FPGA Projects

Figure 1-1 Precise clock distribution using optical fiber diagram

Figure 1-2 Data and instruction transmission using optical fiber diagram

Figure 1-3 Block diagram of the verification system and testing method

Figure 1-4 Real world system and testing environment

Figure 2-1 Block diagram of the digital phase lock drift compensator

Figure 3-1 FPGA system top level block diagram

Figure 3-2 Block diagram of the digital phase lock processing module

Figure 4-1 clock synchronization performance (open loop)

Figure 4-2 clock synchronization performance (close loop)

Distributed data acquisition system over long distance for radio astronomy telescope based on optical fiber

1, Overview

This distributed data acquisition system use optical fiber to implement precise clock distribution and data/instruction transmission at the same time. It is designed for low frequency radio astronomy telescope (China’s 21CMA) to replace their analogy beamforming to digital beamforming and improve their system performance.

I built a verification system simulating two nodes, one local node and one remote node. The system contains two FPGA board (Xilinx KC705), two ADC board (ADI AD9361), two clock jitter cleaner board (TI LMK04906) and some other support hardware. I design and implement the entire FPGA software and write part of the driver and windows application on the PC side.

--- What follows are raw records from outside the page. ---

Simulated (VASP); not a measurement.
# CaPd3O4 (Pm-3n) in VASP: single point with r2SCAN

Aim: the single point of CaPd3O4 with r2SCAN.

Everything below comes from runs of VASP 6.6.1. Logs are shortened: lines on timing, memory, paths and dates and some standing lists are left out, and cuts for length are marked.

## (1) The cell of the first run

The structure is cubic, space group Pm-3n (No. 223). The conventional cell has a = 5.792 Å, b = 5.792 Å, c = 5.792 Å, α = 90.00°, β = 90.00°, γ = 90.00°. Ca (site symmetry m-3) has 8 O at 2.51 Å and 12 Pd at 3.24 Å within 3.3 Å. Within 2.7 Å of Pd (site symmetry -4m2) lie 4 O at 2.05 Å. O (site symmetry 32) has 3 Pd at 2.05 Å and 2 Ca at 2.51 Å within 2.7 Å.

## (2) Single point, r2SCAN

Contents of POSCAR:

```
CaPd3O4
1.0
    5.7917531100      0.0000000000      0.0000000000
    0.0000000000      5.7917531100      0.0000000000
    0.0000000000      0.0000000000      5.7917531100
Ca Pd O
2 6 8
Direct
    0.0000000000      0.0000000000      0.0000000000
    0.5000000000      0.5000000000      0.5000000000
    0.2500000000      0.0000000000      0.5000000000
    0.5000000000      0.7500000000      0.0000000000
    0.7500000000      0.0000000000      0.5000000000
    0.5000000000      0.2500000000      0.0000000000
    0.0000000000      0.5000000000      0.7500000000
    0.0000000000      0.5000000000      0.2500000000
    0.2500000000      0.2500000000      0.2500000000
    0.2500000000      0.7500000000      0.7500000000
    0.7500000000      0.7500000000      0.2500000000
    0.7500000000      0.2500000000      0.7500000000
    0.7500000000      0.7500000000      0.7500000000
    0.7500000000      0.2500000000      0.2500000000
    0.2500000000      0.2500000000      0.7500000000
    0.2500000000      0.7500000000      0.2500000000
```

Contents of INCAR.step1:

The highlight of this system is that the design of a digital phase lock method to compensate the length drift of the optical fiber because of the change of temperature and hugely decrease the long-term clock jitter in the remote side. We test the clock synchronization performance between the local and remote node using this method, the short-term jitter is 1.2ps RMS and the long-term jitter is 5ps RMS. The optical fiber is 200 meter in length and the temperature changes dramatically (at least 30 degree in range). I have been writing a patent based on this method and it will be published soon.

Figure 1-1 Figure 1-2 are the basic diagram of the precise clock distribution and data/instruction transmission using optical fiber.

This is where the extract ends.